A Flume plugin that provides a RabbitMQ Source and Sink. While there are other Flume(ng) plugins that do this as well, this implementation aims to be highly performant and provide tools for mapping message properties to Flume event headers.
This plugin was developed and tested against Flume 1.5.0.
You can find the latest and greatest version on the Releases page.
To install the plugin, copy the jar file to the $FLUME_LIB
directory. For
example, the $FLUME_LIB
directory for Cloudera (CDH5) installed Flume, the
$FLUME_LIB
is /usr/lib/flume/lib
.
The RabbitMQ Source component enables RabbitMQ to act as a source for Flume events. You must create and bind the queue you would like the source to consume from manually in RabbitMQ, prior to starting Flume.
When the Source consumes a message, any message properties() that are set on the message
will be added to the Flume Event
headers, including the exchange and routing key
for the message. () This excludes the headers property which is a free-form key/value table.
This is currently excluded due to the complexity of correctly parsing and dealing with the
different data types that could be returned as values in the headers table.
Using the Flume Event
headers, you could use the type
property, exchange
,
or routing-key
as part of the file path or name when using the HDFS sink.
By default, there is a single consumer thread in the RabbitMQ source.
Each component has its own configuration directives, but the Source and Sink share common RabbitMQ connection parameters.
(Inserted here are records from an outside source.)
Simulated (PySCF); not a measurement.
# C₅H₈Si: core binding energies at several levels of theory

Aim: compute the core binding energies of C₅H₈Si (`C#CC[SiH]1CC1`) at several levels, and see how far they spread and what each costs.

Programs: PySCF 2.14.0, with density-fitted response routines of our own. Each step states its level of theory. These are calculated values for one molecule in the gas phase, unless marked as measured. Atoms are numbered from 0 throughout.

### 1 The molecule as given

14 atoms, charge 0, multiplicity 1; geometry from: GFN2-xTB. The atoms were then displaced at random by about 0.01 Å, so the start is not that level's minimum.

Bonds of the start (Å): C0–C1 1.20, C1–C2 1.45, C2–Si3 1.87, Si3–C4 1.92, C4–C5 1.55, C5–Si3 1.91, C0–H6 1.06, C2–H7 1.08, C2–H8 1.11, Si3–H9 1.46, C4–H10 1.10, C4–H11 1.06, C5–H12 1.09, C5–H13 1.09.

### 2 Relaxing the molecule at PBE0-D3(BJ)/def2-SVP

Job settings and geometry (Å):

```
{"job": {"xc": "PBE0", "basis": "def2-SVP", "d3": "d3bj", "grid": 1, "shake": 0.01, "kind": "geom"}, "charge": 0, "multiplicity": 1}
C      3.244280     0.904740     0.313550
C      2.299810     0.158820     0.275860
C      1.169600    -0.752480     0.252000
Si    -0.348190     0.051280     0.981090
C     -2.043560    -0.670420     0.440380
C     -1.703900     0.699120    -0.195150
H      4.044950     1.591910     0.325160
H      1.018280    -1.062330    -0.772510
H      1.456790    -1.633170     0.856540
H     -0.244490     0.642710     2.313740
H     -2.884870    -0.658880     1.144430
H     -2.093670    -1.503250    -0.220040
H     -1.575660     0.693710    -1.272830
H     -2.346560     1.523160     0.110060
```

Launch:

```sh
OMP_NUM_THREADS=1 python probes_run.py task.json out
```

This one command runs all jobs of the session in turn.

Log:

The Source component has the following configuration options:
Variable | Default | Description |
---|---|---|
host | localhost |
The RabbitMQ host to connect to |
port | 5672 |
The port to connect on |
ssl | false |
Connect to RabbitMQ via SSL |
virtual-host | / |
The virtual host name to connect to |
username | guest |
The username to connect as |
password | guest |
The password to use when connecting |
queue | Required field specifying the name of the queue to consume from | |
auto-ack | false |
Enable auto-acknowledgement for higher throughput with the chance of message loss |
prefetch-count | 0 |
The Basic.QoS prefetch count to specify for consuming |
threads | 1 |
The number of consumer threads to create |
- exchange
- routing-key
- app-id
- content-encoding
- content-type
- correlation-id
- delivery-mode
- expires
- message-id
- priority
- reply-to
- timestamp
- type
- user-id
a1.sources.r1.channels = c1
a1.sources.r1.type = com.aweber.flume.source.rabbitmq.RabbitMQSource
a1.sources.r1.hostname = localhost
a1.sources.r1.port = 5672
a1.sources.r1.virtual-host = /
a1.sources.r1.username = flume
a1.sources.r1.password = rabbitmq
a1.sources.r1.queue = events_for_s3
a1.sources.r1.prefetch_count = 10
The RabbitMQ Sink allows for Flume events to be published to RabbitMQ. The sink
Variable | Default | Description |
---|---|---|
host | localhost |
The RabbitMQ host to connect to |
port | 5672 |
The port to connect on |
ssl | false |
Connect to RabbitMQ via SSL |
virtual-host | / |
The virtual host name to connect to |
username | guest |
The username to connect as |
password | guest |
The password to use when connecting |
exchange | amq.topic |
The exchange to publish the message to |
routing-key | The routing key to use when publishing | |
auto-properties | true |
Automatically populate AMQP message properties |
mandatory-publish | false |
Enable mandatory publishing |
publisher-confirms | false |
Enable publisher confirmations |
When publishing an event message, the RabbitMQ Sink will first look to the event
headers for a routing-key
entry. If it is set, it will use that value when
publishing the message. If it is not set, it will fall back to the configured
routing-key value which defaults to an empty string.
If the auto-properties
configuration option is enabled (default), the event
headers will be examined for standard AMQP Basic.Properties entries (sans the
headers
AMQP table). If the property is set in the event headers, it will be set
in the message properties. Additionally, if the app-id
value is not set in the
headers, it will default to RabbitMQSink
. If timestamp
is not set in the
headers, it will default to the current system time.
- app-id
- content-encoding
- content-type
- correlation-id
- delivery-mode
- expires
- message-id
- priority
- reply-to
- timestamp
- type
- user-id
a1.sinks.k1.channels = c1
a1.sinks.k1.type = com.aweber.flume.sink.rabbitmq.RabbitMQSink
a1.sinks.k1.hostname = localhost
a1.sinks.k1.port = 5672
a1.sinks.k1.virtual-host = /
a1.sinks.k1.username = flume
a1.sinks.k1.password = rabbitmq
a1.sinks.k1.exchange = amq.topic
a1.sinks.k1.routing-key = flume.event
a1.sinks.k1.publisher-confirms = true
- v1.0.2 - Released 2015-01-12
- Fix an issue where the counter names were null for both Source and Sink
To build from source, use maven
:
mvn package
This will download all of the dependencies required for building the plugin and
provide a jar file in the target/
directory.